When the questions came in, the source says, those with power in Kamwokya in Kampala, the party headquarters, swiftly moved to trim Ms Ameny’s powers.  
They divided the People Power diaspora structure into 22 separate sections and the new groups were told to directly report to Kamwokya, as opposed to the diaspora leader as the case was before Ms Ameny started raising financial and accountability questions.
“Before, People Power had USA, UK and Scandinavia,” a source said, “And those who lead those sections were supposed to report directly to the diaspora leader but that changed.”

The source also said Mr Ssenyonyi accused Ms Ameny of trying to create a parallel structure in the diaspora by sidestepping Kamwokya, the seat of NUP. 
The source added that Mr Lewis Rubongoya, the NUP secretary general, gave orders to the new diaspora team to wire the money directly to Kamwokya on a mobile money number.  
 When asked about the allegations, Mr Rubongoya referred us to Mr Senyonyi, who once again insisted that there was no big issue that Ms Ameny raised, except that she was just frustrated after Kamwokya reduced her powers.    Advertisement

After Ms Ameny resigned, Bobi Wine replaced her with Herman Ainebyona.  
Upon taking over, an email written by Ms Ameny and seen by this newspaper indicate that Mr Ainebyona removed her from two WhatsApp groups that she had created for the “Diaspora to connect, engage, strategise, plan, and collaborate”. 

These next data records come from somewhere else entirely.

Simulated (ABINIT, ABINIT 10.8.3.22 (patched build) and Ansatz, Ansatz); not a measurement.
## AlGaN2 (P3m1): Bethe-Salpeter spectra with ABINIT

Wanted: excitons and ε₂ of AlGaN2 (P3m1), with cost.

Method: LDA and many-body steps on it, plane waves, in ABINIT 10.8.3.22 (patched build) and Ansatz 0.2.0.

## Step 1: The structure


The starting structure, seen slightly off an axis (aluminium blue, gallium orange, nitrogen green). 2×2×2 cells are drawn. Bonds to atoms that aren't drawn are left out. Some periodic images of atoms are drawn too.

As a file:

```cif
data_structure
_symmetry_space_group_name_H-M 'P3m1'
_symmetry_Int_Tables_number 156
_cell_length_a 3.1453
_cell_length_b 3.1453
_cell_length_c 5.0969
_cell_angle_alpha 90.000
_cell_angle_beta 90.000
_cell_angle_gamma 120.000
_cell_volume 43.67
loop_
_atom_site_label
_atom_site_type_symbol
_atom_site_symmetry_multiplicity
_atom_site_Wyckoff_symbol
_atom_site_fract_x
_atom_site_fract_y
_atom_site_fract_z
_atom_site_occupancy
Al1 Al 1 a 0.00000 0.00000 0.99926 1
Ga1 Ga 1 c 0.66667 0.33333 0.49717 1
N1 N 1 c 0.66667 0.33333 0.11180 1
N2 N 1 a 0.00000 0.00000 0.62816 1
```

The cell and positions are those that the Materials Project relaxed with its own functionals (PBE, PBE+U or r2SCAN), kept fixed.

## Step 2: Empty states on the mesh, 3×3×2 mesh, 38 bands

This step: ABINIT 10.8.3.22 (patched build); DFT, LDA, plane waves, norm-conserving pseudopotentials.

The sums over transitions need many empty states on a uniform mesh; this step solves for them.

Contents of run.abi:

In the email, Ms Ameny accuses one Mr Joel Ssemakula, who is one of the People Power coordinators in the US, of making tribalistic comments against her, something the opponents of People Power and now NUP have at times raised.
But Mr Senyonyi denied the tribal charge, saying that Mr Ainebyona, who replaced Ms Ameny, is from western Uganda and not from Buganda, where their detractors point out that most of them hail from.